Don’t rely on autopilot: Car safety tech still flawed, inconsistent
IIHS report on driver-assistance technology shows its flaws
New report from IIHS shows driver assist technology is still flawed and is no substitute for a fully attentive human driver. If you’re not paying attention, driver assist systems can even land you in a crash.
The Insurance Institute for Highway Safety, known for their extensive crash testing and safety ratings, investigated just how reliable driver assistance technology is. Their findings varied by brand. But, the overall conclusion was that autonomous vehicle technology has a long way to go before human drivers can feel comfortable giving up the steering wheel.
The 2017 BMW 5-series, 2017 Mercedes-Benz E-Class, 2018 Tesla Model 3 and 2016 Model S, and 2018 Volvo S90 were evaluated.
What is driver assistance technology?
Driver assistance technology refers to the features in a car designed to help prevent collisions. It’s not “self-driving” exactly, but it is a precursor to autonomous vehicles: semi-automated technology designed to compensate for human error. Some examples include:
- Adaptive cruise control
- Active lane keeping
- Automatic braking
The Society of Automotive Engineers (SAE) International ranks this kind of safety tech on a scale from zero to five (full autonomy). Features like the ones listed above are considered Level 2.

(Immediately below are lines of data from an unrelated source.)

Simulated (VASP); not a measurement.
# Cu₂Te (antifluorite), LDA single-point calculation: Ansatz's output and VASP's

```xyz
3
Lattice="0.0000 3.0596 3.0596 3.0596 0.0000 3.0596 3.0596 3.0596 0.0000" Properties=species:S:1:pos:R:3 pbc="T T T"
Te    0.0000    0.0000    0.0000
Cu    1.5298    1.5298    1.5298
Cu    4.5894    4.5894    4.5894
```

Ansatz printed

Car safety systems inconsistent
Driver assistance tech has increasingly become more common in new vehicles. Tech has pushed the standard higher for vehicle safety, requiring that certain features be made standard in order for a vehivle to qualify for a higher safety rating. As safety ratings are an important factor for many car buyers, automakers must include these features to keep up with the competition. It’s a good thing for highway safety, at least in theory. This new report suggests that while AI-powered tech has the potential to prevent accidents, it is also flawed. The researchers found that driver-assist technology performance was inconsistent across different brands – some performed better than others. Overall, none of the vehicles tested performed as intended 100% of the time, and there was no conclusive “winner” among them. In the road tests the researchers performed, the safety technology failed in various traffic situations. Automation failures ranged from the annoying (unnecessary braking) to the dangerous (failing to brake for stopped traffic, or veering into the wrong lane).
Drivers must pay attention
While safety tech features can be an aid to drivers and help reduce crashes, the danger lies in relying on the technology too much. The promise of automatic braking or lane-keeping can lull drivers into a false sense of security, causing them to be less alert or responsive than they might otherwise be. The fact remains that drivers must pay full attention to the road and their vehicle at all times and be ready to intervene when automated features can’t handle the complex realities of driving.